The apartment complex has a small deli round the back, which is from where I was returning with a quart of milk when I heard the building alarm sounding. This usually means some kid pulled it, but that hasn't happened since the family was evicted, due to the you-don't-understand-my-child's nastiness, which included keying cars. The fire alarm is a giant, clanging bell, one installed on every floor. With twelve of them going off at once, you can hear it at the far end of the complex.
I will then be going up the nine flights of stairs, as the elevators are programmed to go to the first floor and stop working until the engineer, who has to be called in to turn the alarm off if it's after hours, arrives and resets things. I was not looking forward to the stairs, even though it is less of a nuisance than it is a visit to funky town. Need the end of a marijuana cigarette? Yesterday's lunch wrappers? Trot the stairwell, it will be there.

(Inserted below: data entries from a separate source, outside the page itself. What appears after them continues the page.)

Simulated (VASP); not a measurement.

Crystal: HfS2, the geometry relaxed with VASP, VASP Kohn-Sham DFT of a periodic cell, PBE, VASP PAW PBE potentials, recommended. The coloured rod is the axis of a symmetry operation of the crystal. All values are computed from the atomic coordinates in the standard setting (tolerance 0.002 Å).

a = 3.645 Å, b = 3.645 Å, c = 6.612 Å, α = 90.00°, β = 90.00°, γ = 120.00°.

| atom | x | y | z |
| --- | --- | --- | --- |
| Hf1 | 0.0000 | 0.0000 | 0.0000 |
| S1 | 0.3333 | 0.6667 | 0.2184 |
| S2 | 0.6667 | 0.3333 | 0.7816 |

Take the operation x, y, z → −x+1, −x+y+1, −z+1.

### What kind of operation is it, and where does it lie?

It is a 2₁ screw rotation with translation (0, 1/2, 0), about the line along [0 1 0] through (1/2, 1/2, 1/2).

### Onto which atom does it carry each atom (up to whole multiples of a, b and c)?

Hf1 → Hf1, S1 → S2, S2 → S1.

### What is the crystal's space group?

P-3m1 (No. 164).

Okay, okay, I start the journey. Except by the time I got to the second floor, there was a smell of burnt hair, people running down past me, and smoke. Fire? I asked; yeah yeah yeah, fire, they loudly asserted, buzzing by. Time to reevaluate the situation in a safer area; I turned back down the stairs and found a cluster of neighbors that mostly I have never seen. It was a long five minutes before the firemen pulled up; they found the apartment on the third floor, and the emergency turned out to be burned dinner. No flames, but an immense amount of smoke which reached up to my floor and beyond. Makes you wonder what they put in those microwave dinners; sugar, compounded by the plastic tray could do the trick. Just ask my Mom, after one of my chemistry set explorations.
The firemen left, the smoke hung greasily thick, and the bell clanged on. I headed back up the stairwell
to home, to see how the cats were doing. With them it ranges from indifference to disappearing god knows where; that alarm sounded for one hour and twenty minutes last year, when the man with the key couldn't be found. I was as jangled as feline nerves myself. But what could I have done to save my guys if it were a real fire? The artwork? Family photos?
This building is constructed of concrete slabs and loaded with asbestos in the linoleum; add a metal door, and the place is generally considered fireproof except for the things people have stuffed into their spaces. My paints and papers would certainly add to the inferno besides the wooden furniture and six bookcases. I usually don't think of these things, but I do have two fire extinguishers; one at the front, and one at the back. In the fifteen years I have lived here, there has only been one genuine fire on a Christmas Day; someone was wrapping presents too close to a lit candle, the paper caught, she knocked over her vodka on ice and there went the Christmas tree. It was contained to her own, but smoke heavily damaged the upper apartments. To get to any floor, the firemen have to haul themselves up while wearing 70 pounds of equipment plus any crowbars or axes. They were not happy, but the alarm system couldn't discern between blackened chicken parmesan or a genuine blaze.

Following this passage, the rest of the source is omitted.